* Chinese firms take 170 days to turn working capital to cash
* Companies owe and are owed more than any time since 2006
* Firms complain of difficulties getting bank loans
* P2P lending more than tripled in first two months of 2016
* Companies increasingly selling receivables to discounters
By Adam Jourdan and Umesh Desai
SHANGHAI/HONG KONG, March 24 (Reuters) - Chinese companies, with ever more cash tied up in stocks and unpaid bills, are facing their tightest liquidity crunch in a decade, according to a Reuters analysis, forcing some into more costly and less secure borrowing to stay afloat.
The analysis of Chinese listed companies that have reported 2015 earnings shows it takes them almost 170 days to turn working capital - broadly the net amount tied up in stocks and bills payable and receivable - into cash.
For the 141 of the companies that have been around for at least a decade, the figure is 130 days, compared with roughly one month 10 years ago, and both the amount clients owe them and the amount they owe suppliers are at the highest level since at least 2006.

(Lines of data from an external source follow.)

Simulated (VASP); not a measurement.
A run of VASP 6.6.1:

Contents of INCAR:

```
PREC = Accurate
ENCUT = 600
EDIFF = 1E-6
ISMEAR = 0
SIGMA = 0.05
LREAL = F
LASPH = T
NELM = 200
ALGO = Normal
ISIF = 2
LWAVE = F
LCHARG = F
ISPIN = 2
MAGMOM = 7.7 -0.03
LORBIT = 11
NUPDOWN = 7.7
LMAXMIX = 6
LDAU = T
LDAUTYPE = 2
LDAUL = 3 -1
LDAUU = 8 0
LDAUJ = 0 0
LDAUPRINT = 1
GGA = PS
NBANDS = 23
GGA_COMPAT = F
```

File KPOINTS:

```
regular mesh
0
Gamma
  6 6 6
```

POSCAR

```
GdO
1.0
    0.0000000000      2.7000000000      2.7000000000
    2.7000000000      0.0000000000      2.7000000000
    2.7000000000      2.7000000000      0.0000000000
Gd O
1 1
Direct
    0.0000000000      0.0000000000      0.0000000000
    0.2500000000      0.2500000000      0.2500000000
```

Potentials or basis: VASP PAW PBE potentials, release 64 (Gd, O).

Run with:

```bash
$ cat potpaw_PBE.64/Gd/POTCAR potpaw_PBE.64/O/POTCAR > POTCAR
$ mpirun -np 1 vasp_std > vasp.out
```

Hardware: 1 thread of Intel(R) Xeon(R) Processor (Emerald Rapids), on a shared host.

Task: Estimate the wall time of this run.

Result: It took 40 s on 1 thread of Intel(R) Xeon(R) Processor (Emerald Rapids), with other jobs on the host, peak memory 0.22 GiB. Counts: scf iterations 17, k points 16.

The figures demonstrate the growing strains on Chinese companies as banks, chastened by a doubling in bad loans last year, become increasingly reluctant to lend into China’s slowing economy.
Banks prefer to lend to state-owned enterprises, rather than the smaller businesses that provide 80 percent of urban employment and 60 percent of GDP, so rate cuts and monetary easing steps from China’s central bank are not making life much easier for them.
“The last two years, people often say things are okay, but then don’t pay up,” said a manager at Shandong Wansheng Stainless Steel in eastern China, who gave his surname as Wang.
“It has a big impact; it means we don’t have enough capital and have to find other channels.”
The squeeze is particularly acute for small businesses like Gangye Machinery in Suzhou, eastern China, which have less clout with suppliers and lenders alike.
Pan Zhengqiang, who owns the firm, said his clients are taking two to three months to pay, up from one to two months a year ago, and his bills are piling up and his staff still need paying.
He wants a bank loan, but says the banks have too many conditions for people like him, and they always find a reason to turn him down.
“If I can’t get a loan there, then I have to go to relatives or friends,” said Pan. “If I can’t even borrow from them, then the only options left are microcredit firms and loan sharks.”
The unmet needs of people like Wang and Pan are fuelling a boom in alternative lending such as online loans brokered on peer-to-peer (P2P) platforms, in a country where regulators are already fretting about the hidden risks in its sprawling shadow banking industry.
P2P loans shot up in the first two months of the year to hit 243 billion yuan ($37 billion), versus 69 billion for the same period in 2015.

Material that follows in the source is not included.